Proxmox just died with: nvme nvme0: controller is down; will reset: CSTS=0xffffffff, PCI_STATUS=0x10

Looking into this further, I think it might just be an issue with power states:

https://bugs.launchpad.net/ubuntu/+source/linux/+bug/1705748
https://bugzilla.kernel.org/show_bug.cgi?id=195039
https://docs.microsoft.com/en-us/wi...-management-for-storage-hardware-devices-nvme

On the WD SN850 I have:

Code:
ps    0 : mp:9.00W operational enlat:0 exlat:0 rrt:0 rrl:0
          rwt:0 rwl:0 idle_power:0.6300W active_power:9.00W
ps    1 : mp:4.10W operational enlat:0 exlat:0 rrt:0 rrl:0
          rwt:0 rwl:0 idle_power:0.6300W active_power:4.10W
ps    2 : mp:3.50W operational enlat:0 exlat:0 rrt:0 rrl:0
          rwt:0 rwl:0 idle_power:0.6300W active_power:3.50W
ps    3 : mp:0.0250W non-operational enlat:5000 exlat:10000 rrt:3 rrl:3
          rwt:3 rwl:3 idle_power:0.0250W active_power:-
ps    4 : mp:0.0050W non-operational enlat:5000 exlat:45000 rrt:4 rrl:4
          rwt:4 rwl:4 idle_power:0.0050W active_power:-

Code:
nvme get-feature -f 0x0c -H /dev/nvme0
get-feature:0xc (Autonomous Power State Transition), Current value:0x000001
    Autonomous Power State Transition Enable (APSTE): Enabled
    Auto PST Entries    .................
    Entry[ 0]
    .................
    Idle Time Prior to Transition (ITPT): 750 ms
    Idle Transition Power State   (ITPS): 3
    .................
    Entry[ 1]
    .................
    Idle Time Prior to Transition (ITPT): 750 ms
    Idle Transition Power State   (ITPS): 3
    .................
    Entry[ 2]
    .................
    Idle Time Prior to Transition (ITPT): 750 ms
    Idle Transition Power State   (ITPS): 3
    .................
    Entry[ 3]
    .................
    Idle Time Prior to Transition (ITPT): 2500 ms
    Idle Transition Power State   (ITPS): 4
    .................
 
Last edited:
  • Like
Reactions: leesteken
I think I may be near the end of the journey https://git.launchpad.net/~ubuntu-k.../?id=47add9f75714fabd3702dca0e5899a56d2f3ee2f

Essentially, it seems some deep power states are not working on some SSDs on Linux, and there's a quirk patch.

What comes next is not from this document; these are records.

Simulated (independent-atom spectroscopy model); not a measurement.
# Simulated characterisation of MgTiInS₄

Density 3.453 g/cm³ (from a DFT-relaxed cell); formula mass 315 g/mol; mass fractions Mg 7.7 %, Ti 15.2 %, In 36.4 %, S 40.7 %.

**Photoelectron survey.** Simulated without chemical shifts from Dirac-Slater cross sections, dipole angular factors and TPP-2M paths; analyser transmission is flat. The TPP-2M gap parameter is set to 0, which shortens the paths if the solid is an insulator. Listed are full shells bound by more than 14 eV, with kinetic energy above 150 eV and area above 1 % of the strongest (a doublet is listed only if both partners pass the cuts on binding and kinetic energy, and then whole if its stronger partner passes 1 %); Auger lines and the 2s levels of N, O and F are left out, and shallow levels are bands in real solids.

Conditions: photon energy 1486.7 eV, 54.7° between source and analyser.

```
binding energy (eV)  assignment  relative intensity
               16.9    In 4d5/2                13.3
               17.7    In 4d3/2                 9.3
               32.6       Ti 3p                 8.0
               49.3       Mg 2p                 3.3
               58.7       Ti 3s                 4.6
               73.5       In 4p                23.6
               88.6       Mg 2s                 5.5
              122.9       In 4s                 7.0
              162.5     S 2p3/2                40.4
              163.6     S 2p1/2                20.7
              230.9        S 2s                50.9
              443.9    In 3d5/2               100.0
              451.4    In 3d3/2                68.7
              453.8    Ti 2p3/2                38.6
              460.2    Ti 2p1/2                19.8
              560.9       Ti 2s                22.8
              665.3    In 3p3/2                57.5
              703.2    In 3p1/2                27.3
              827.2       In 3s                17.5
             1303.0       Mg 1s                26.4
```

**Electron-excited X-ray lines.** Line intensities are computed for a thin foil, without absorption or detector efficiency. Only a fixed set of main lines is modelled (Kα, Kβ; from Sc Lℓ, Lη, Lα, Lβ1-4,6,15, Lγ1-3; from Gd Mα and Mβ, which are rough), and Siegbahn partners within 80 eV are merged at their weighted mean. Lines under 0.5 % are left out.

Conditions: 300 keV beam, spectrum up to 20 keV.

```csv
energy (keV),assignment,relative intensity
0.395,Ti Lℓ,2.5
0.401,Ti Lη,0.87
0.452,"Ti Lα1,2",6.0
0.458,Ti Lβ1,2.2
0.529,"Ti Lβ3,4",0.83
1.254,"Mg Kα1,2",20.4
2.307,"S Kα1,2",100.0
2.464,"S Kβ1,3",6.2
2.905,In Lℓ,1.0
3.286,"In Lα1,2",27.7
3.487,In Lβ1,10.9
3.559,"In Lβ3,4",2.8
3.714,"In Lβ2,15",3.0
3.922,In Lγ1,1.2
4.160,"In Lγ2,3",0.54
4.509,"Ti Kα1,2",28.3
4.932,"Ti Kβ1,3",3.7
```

That said, the annoying thing is how to reliably reproduce this error in order to be confident in the solution.

I've sent an email to the linux-nvme mailgroup offering to try the quirk http://lists.infradead.org/pipermail/linux-nvme/2022-May/thread.html

I see there's a fairly recent one as well on the same topic, but for a Seagate Firecuda 530: http://lists.infradead.org/pipermail/linux-nvme/2022-May/031923.html

I just worked out how to search the linux-nvme mailgroup. You can see there's loads of reports on this https://lore.kernel.org/linux-nvme/?q="controller+is+down"
 
Last edited:
Hi all,

I'm no Proxmox user but I just registered because this thread led me to the solution, after my WD SN850 started "failing" under Ubuntu 20.04 with 5.18 Liquorix Kernel. I figured it was a power management issue, which I solved by deactivating PCIe APM in BIOS and using the following kernel parameters at boot:

Code:
acpi_enforce_resources=lax nvme_core.default_ps_max_latency_us=0 pcie_aspm=off

Not all of those may be necessary, but I could not be bothered yet to narrow it down any further - I'm happy I can access my drive again even 5min after boot! :)

Thanks for the pointers especially @marcosscriven and I hope you did get the issue sorted yourself!


Cheers,
r.
 
Last edited:
hey guys i have a samsung 980 pro ssd with the same problem. The thing that did it for me is updating the bios. I am using an ryzen am4 platform. that did the tricks
 
In a recent experiment with 4xNVMe NAS setup I faced the same issue and was tied to insufficient power.
The system was stable no matter the workload with 3 drives, stable when only reading lightly with 4 drives and reliably failing when reading intensively (for example ZFS scrubbing) or writing (ZFS rebuild).
Fast NVMe drives and old drives can absorb north of 2.5A on 3.3v
When I installed slow and less power-hungry drives the instability was gone for good, and the difference from the outside was non-existent.
 
  • Like
Reactions: leesteken
Hello everyone,

I'm facing the same problem with Proxmox with an NVMe KC3000 disk. The Proxmox version is 8.4.0 and kernel "Linux bius 6.14.0-2-pve #1 SMP PREEMPT_DYNAMIC PMX 6.14.0-2 (2025-04-10T17:57Z) x86_64 GNU/Linux"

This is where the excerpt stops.